A giant planet twice the mass of Jupiter has been detected after previous searches failed to find it. The planet was predicted to explain swirling arms within the protoplanetary disk around a very young star, but was missed because its light is at unexpectedly long wavelengths. Just as the planet’s discovery solves the spiral arms mystery, its redness creates a new one, with some interesting possible explanations under investigation.
Point a powerful enough telescope at the sky and sometimes you will find an object with a bright center surrounded by spiral arms. Normally this will be a galaxy with a structure like that of our own Milky Way. If you’re operating in the infrared, however, you might be looking at a star so young it’s still surrounded by its protoplanetary disk, the gas and dust from which its planets will eventually form.
Of the 29 suitably young stars close enough for detailed study, eight have distinct spiral arms within their disk. These have been attributed to the gravitational influence of giant planets that formed before the rest of the system coalesces. Proving this has been difficult, however, including for MWC 758, a star system 500 lightyears away in Taurus. Now, however, a paper in Nature Astronomy announces the discovery of MWC 758c.
The arms of spiral galaxies form without any giant gravitational fields to shepherd them, but models of protoplanetary disks indicate apparently similar structures should require a planetary initiator. This then influences the way smaller objects coalesce – Jupiter probably shaped the Earth and other inner planets this way. A possible planet, MWC 758b, was discovered in 2018, but subsequent observations failed to confirm it. The lack of a shepherding planet has been such a troubling problem that several papers have been written trying to work out where it is lurking after a decade of observations.
The discovery was finally made using the Large Binocular Telescope (LBT) Interferometer at Mount Graham, Arizona. The LBTI is unusual among Earth-based telescopes in that it can see well into the infrared, as well as at optical wavelengths.
In visible light, a planet like this one is so outshone by its star we have little hope of seeing it. However, in the infrared, the difference is less dramatic. This has allowed us to spot a number of newly-formed giant planets still hot from their formation.

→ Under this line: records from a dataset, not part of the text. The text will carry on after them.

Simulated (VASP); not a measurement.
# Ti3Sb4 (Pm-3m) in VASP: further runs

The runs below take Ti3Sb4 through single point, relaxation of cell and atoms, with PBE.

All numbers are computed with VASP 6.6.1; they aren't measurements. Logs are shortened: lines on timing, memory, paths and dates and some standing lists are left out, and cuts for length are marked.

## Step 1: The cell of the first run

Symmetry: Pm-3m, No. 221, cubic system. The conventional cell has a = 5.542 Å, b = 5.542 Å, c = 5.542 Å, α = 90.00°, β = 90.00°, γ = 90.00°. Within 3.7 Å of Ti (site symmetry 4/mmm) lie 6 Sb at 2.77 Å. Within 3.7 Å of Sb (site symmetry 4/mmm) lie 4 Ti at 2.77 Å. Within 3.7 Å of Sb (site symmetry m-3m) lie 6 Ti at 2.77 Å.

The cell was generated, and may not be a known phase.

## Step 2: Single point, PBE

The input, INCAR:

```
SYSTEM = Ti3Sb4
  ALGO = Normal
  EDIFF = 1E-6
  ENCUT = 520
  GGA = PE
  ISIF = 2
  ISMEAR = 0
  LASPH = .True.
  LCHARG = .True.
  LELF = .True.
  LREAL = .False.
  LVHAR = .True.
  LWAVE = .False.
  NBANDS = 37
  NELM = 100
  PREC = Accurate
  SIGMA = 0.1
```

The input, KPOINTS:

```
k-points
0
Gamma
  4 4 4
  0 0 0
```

Large Binocular Telescope Interferometer (LBTI) image of MWC 758 system in infrared wavelengths. C points to the suspected planet MWC 758c, thought to be driving the formation of at least one of the spiral arms.
Image Credit: K. Wagner et al.
To see MWC 758c, however, the authors had to look at longer wavelengths than has been required for other such emerging planets. It doesn’t get bright until even further into the infrared than any planet we have seen before, and its discoverers want to know why.
“We propose two different models for why this planet is brighter at longer wavelengths,” said Dr Steve Ertel of the University of Arizona in a statement. “Either this is a planet with a colder temperature than expected, or it is a planet that’s still hot from its formation, and it happens to be enshrouded by dust.” Dust absorbs shorter wavelengths more than longer ones, and makes objects look redder than they are.
If MWC 785c is cold (relatively speaking, the light is consistent with being about 200°C (392°F)) it would upset much of what we think we know about planet formation. It might also offer a chance to study carbon chemistry in a planet cold enough to have water clouds in its atmosphere.
Being surrounded by dust would be less surprising, but interesting in a different way. Some of the encircling dust might end up settling on MWC 758c and making it larger, but some could go into forming moons like Jupiter’s big four. It would be exciting to be able to watch the process in action.
Time has been granted on the JWST in 2024 to look at MWC 758 and hopefully settle the question.
The paper is published in Nature Astronomy.